Andrei Solodkov: It was not me coming to Orthodoxyit was God leading me. The fact that I’ve been in the Orthodox Church for 20 years now is simply God’s grace toward me. I was surrounded by good people: I already mentioned Oleg Mikhailovich, later I also met Father Oleg Stenyayev. Maybe one of the steps toward Orthodoxy that I made was influenced by the fact that I saw real and sincere kindness. Not just an American smile, but a true sincerity. I was accepted the way I was. I didn’t have to prove that I’m better than I actually am, didn’t have to jump out of my skin as they’re doing in Adventism nowadays. This good disposition meant that there were no accusations or reproaches. Our Lord Jesus Christ had the same attitude when he spoke to the Samaritan.

I saw enormous distortions of truth in the Adventist translation of the Holy Scripture! Mostly with regard to the Tradition

Another step was influenced by the voice of God. God called me and I responded. The third step was influenced by my studying the belief system to understand what was true and what was not. For example, the matter of Tradition. Adventists did their own translation of the Holy Scripture. I even feel embarrassed for them about that. I always considered them fairly honest and intelligent people. But I saw enormous distortions of truth in this translation! Let’s take Tradition, for example. In all passages that refer to the Apostolic Tradition, they removed the word and totally distorted the text. In the second letter to the Thessalonians (2:15) and the first letter to Corinthians (11:2), they translated the Greek word παράδοσις as “what you heard” or “the truth you heard from us”. In the passages where the word παράδοσις is used in a negative context, e.g. Mark 7:8, Matthew 15:3, they left the word “tradition” in the translation.

Father George: We should clarify that the Greek word παράδοσις is translated as “tradition”. In the New Testament, there are passages where the tradition of men is referenced negatively and at the same time there are passages that refer to the true Apostolic Tradition, for example when Apostle Paul praises his followers for their adherence to the Tradition. The word παράδοσις is used in both cases. Apparently, having gotten tired of Orthodox people referring to those texts that establish the importance of the Holy Tradition, our Russian Adventists decided to translate the passages where the Tradition is mentioned in a positive sense as, “the truth” or “the things you heard from us” which is an obvious distortion as παράδοσις is literally translated as “tradition”.

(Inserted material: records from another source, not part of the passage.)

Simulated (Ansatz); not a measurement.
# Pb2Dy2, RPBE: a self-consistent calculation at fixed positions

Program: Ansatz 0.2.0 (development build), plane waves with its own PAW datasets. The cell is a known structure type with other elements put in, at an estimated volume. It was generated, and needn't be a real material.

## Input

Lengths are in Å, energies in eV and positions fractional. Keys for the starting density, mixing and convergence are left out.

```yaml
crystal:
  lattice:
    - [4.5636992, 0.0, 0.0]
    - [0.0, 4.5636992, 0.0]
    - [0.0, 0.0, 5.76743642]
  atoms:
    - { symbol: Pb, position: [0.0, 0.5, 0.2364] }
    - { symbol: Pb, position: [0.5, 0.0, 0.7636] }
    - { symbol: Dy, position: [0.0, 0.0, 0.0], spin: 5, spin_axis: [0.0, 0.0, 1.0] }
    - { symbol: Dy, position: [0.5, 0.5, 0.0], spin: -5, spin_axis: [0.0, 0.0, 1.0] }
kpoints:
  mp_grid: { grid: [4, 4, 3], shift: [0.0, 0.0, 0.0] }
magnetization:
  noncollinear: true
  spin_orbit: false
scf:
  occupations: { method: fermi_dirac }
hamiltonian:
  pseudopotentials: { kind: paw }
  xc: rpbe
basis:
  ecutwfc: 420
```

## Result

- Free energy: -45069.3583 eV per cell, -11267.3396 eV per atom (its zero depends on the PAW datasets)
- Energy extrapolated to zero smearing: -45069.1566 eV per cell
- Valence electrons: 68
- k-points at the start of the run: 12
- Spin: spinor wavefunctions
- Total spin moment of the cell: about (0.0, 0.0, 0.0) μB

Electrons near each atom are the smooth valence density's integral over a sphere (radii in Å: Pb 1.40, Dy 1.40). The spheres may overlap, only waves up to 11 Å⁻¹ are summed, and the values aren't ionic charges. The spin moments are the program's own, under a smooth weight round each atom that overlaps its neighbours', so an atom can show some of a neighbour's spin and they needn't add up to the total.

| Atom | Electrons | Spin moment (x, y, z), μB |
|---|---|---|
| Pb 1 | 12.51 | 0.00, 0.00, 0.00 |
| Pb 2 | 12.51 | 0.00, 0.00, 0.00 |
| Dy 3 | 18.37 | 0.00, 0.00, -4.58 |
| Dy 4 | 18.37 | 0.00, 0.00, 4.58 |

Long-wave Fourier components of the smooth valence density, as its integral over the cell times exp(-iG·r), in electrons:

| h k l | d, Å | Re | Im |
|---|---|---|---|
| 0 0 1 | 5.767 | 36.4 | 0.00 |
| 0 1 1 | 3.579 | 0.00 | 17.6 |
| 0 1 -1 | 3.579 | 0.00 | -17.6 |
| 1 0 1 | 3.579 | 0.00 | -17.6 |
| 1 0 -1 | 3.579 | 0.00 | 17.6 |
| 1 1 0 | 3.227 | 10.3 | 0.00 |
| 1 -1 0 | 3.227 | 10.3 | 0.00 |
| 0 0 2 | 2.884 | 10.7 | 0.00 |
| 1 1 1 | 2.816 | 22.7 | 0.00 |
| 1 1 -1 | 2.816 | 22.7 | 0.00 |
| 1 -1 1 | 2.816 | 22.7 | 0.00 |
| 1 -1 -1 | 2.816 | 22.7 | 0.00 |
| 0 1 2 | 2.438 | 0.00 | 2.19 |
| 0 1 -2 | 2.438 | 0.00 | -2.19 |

Andrei Solodkov: All Protestants, including Adventists, say that the Bible explains itself. But this contradicts the words of Apostle Peter who wrote, And account that the longsuffering of our Lord is salvation; even as our beloved brother Paul also according to the wisdom given unto him hath written unto you; As also in all his epistles, speaking in them of these things; in which are some things hard to be understood, which they that are unlearned and unstable wrest, as they do also the other scriptures, unto their own destruction. (2 Pet. 3:15-16). This means that the Bible is not sufficient to explain itself as people can interpret it wrongly unto their own destruction. This is a very important issue. Choosing the faith is not a matter of choosing a convenient, comfortable and cozy place. First of all, it is a matter of salvation.

I’ll explain why I started talking about it. The thing is that when I was an Adventist, I saw that the Scripture differentiates between two traditionsthe one that the apostle praises people for and the other for which he reprimands them. When I prepared my graduation thesis, I wanted to disprove the idea that Tradition is not necessary. I chose this topic on my fourth year at Zaokskaya seminary. When I learned that there were two traditions, I immediately recalled the words of our Savior, Search the scriptures; for in them ye think ye have eternal life: and they are they which testify of me. (Jn. 5:39). What if that Scripture is distorted and misunderstood? This will lead people astray.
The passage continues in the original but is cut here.